In this article, we’ll analyze the relative performances of the Alerian MLP Index (or AMZ) and the S&P 500 Index (or GSPC) over the last ten years.
From the end of the financial crisis through the end of 2014, MLPs clearly outperformed the S&P 500 Index due to the US energy shale boom. MLPs invested heavily in growth projects and continued to grow their distributions while maintaining attractive yields. This activity resulted in increased MLP exposure by both institutional and retail investors.

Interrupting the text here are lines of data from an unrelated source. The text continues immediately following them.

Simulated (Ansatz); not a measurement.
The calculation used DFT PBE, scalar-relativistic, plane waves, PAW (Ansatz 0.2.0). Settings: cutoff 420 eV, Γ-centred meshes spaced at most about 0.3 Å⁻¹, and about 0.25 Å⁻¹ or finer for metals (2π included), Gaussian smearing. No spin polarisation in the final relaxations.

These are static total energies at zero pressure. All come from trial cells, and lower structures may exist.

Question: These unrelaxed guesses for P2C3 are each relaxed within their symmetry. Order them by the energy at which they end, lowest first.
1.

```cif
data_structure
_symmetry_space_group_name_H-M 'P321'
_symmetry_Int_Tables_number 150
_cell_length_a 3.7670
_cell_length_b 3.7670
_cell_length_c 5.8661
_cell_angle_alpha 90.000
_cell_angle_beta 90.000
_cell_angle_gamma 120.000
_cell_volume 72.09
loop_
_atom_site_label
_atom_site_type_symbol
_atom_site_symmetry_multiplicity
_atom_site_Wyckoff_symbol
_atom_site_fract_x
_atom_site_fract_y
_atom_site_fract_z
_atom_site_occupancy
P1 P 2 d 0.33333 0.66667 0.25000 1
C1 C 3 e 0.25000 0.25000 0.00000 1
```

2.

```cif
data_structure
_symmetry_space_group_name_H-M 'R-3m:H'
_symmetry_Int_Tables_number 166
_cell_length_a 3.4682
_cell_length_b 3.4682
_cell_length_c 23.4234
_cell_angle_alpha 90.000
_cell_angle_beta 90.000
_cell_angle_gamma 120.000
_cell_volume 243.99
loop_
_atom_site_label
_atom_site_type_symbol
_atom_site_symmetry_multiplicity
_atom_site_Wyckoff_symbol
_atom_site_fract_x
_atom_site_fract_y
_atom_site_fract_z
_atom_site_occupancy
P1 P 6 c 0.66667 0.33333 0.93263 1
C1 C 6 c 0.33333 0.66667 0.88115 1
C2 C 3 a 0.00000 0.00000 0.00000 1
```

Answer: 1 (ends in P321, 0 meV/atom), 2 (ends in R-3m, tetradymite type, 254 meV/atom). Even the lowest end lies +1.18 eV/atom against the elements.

At the end of 2014, investors started dumping anything related to oil and natural gas due to the fall in US energy prices. Even MLPs, which generally have lower commodity price exposures and fee-based revenues, saw major sell-offs. These sell-offs were attributed to the overbuilding of pipeline capacity, falling MLP throughput volumes, and general negative sentiments toward the energy sector. As a result, AMZ underperformed GSPC from 2014 to 2016.
In February 2016, AMZ was trading close to the lows it saw during the financial crisis. It’s risen 18% since its February low, resulting in a YTD (year-to-date) price rise of 2.0%. Including a 7.5% yield, AMZ has returned 9.5% YTD on a total return basis. At the same time, GSPC has returned 8.0% on a total return basis.
Although MLPs have underperformed the S&P 500 Index over the past two years, investors can still consider them an investment option, especially considering benefits such as high yield investments and high distribution growth. We’ll discuss these two factors later in the series.
AMZ also sees diversification benefits. Its correlation with other indexes is low, implying that the inclusion of MLP securities in your portfolio could help to diversify your risk. AMZ has had average correlations of 0.5 and -0.18 with the S&P 500 Index and the S&P/BGCantor U.S. Treasury Bond Index in the past three years.
Investors looking to take advantage of the recent US shale energy boom can invest in energy-related MLPs, which represent the majority of the MLP universe. Specifically, midstream companies have huge growth potentials, considering the massive demand for energy infrastructure required to support the expected rise in supply and demand of energy commodities in the long term.